NASA has awarded a grant of US$ 10 million to a Texas-based company to develop a revolutionary engine that could send humans to Mars in just 39 days.

The Ad Astra Rocket company from Webster will develop the Vasimr engine which uses plasma, an electrically charged gas, as a propellant.

“This is like no other rocket that you may have seen in the past. It is a plasma rocket. The Vasimr rocket is not used for launching things. It is used for things already there, which we call ‘in space propulsion,’” said the company’s CEO, Franklin Chang-Diaz, who is a former astronaut and flew on seven space shuttle missions.

The Vasimr engine works by heating plasma to extreme temperatures using radio waves. Strong magnetic fields then funnel this plasma out of the back of the engine.

This in turn creates thrust, helping to propel the engine at extreme speeds.

Over a three-year period, NASA will give the company in the region of US$ 10 million to enable the engine to fly in space, ‘rt.com’ reported.
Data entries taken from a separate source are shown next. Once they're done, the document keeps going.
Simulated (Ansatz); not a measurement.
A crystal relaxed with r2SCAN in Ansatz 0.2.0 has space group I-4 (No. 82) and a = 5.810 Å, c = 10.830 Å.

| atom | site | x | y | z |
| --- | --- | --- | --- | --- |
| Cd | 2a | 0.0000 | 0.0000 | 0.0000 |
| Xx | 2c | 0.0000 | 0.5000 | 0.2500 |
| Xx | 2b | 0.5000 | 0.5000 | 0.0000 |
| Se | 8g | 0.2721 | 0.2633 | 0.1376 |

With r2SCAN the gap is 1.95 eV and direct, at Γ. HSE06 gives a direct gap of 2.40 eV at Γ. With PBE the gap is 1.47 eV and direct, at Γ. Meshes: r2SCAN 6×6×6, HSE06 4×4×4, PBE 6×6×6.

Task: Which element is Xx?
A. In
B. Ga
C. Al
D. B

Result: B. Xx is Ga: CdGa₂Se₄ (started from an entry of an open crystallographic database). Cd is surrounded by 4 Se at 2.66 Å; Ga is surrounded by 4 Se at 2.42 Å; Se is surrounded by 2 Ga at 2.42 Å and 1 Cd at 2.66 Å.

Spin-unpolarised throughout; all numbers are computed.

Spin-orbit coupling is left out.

This will be achieved with a demonstration of their new prototype, the VX-200-SS, which will be able to fire continuously for more than 100 hours.

NASA will then consider employing the propulsion system on future excursions to Mars.

The company is also thinking about other projects for its Vasimr engine, such as asteroid retrieval, which would bring the space rocks closer to Earth, allowing them to be mined.